Food Delivery Brands, the Spain-based restaurant group that manages Telepizza and Pizza Hut, has reached a creditors and shareholders refinancing agreement as part of its strategy to grow the business and secure future expansion.
The debt refinancing involves a close deduction of nearly 240 million euros and the extension of repayment terms through 2028, with an additional injection of 71 million euros.
The operation is in its final stages and is subject to a judicial formalization process. The framework agreement was signed earlier this year and is expected to close in the second half of the year. It is supported by a group of senior bondholders representing more than 80 percent of the total.
Bondholders take control
Upon closing, Oak Hill Advisors, Blantyre Capital Limited, and HIG Capital are anticipated to take a leading role. This would alter the shareholding of Food Delivery Brands, the current owner of the company’s primary debt, including Fortress Investment Group LLC and TREO. AM would assume control of the group and existing shareholders would be fully diluted.
The new shareholders are set to inject fresh funds totaling 31 million euros to safeguard the group’s liquidity while all legal steps are finalized as the company disclosed in a related filing.

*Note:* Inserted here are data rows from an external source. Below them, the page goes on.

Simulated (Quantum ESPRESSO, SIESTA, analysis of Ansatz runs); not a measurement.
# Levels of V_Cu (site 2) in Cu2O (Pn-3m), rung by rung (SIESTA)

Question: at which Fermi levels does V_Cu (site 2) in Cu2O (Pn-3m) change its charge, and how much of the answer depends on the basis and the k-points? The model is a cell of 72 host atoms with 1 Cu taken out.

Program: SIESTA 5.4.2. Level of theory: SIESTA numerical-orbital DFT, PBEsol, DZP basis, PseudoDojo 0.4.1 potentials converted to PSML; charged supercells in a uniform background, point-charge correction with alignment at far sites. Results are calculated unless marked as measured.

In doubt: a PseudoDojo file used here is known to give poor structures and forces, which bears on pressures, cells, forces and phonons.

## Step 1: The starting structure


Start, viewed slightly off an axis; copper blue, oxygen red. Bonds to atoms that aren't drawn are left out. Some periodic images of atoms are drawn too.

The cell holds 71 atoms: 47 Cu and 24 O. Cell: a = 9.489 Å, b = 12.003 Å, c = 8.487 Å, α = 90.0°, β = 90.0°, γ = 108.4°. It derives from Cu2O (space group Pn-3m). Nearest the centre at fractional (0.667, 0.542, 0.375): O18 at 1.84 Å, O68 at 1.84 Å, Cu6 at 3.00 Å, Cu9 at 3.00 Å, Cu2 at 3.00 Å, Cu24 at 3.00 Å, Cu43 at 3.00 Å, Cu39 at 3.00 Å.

Additional support could expand to around 60 million by the end of the process, underscoring the bondholders’ confidence in the company and its prospects. An extra 11 million is planned to be added to existing shareholders after judicial approval of the process.
The debt restructuring agreement includes capitalizing a substantial portion of the group’s current debt, roughly 50 percent, at a discount near 240 million euros, and extending the repayment terms to 2028. This restructuring translates into a projected leverage profile that shows improved EBITDA levels in the coming years.
Creditors have also agreed to renew the temporary suspension on interest payments on premium bonds, first granted on January 16 and extended through July 17, 2023, and subsequently extended to October 16, 2023.
Results presentation
The deadline for submitting 2022 results has been extended to July 2023.
The operation marks a turning point for the group and signals a new, healthier phase. It is expected to affect the 2022 accounts, influence the investments made by existing shareholders, and alter their stake following the refinancing process.
The depreciation noted is purely accounting-related. Reported revenue, measured at constant exchange rates, exceeded 1.3 billion euros in 2022, up 10.4 percent versus 2021, but this figure does not fully reflect the business’s resilience or long-term momentum.
278 million adjustments
While 2022 may show an accounting loss of 278 million euros, the loss is tied to the adjustments for existing shareholder investments and the higher financial burden borne by those shareholders. The loss is expected to shrink sharply after the debt and refinancing are completed.
Excluding these factors, adjusted EBITDA under IFRS16 would be 58 million euros, about 18 percent lower than 2021 due to inflationary effects on operating margins.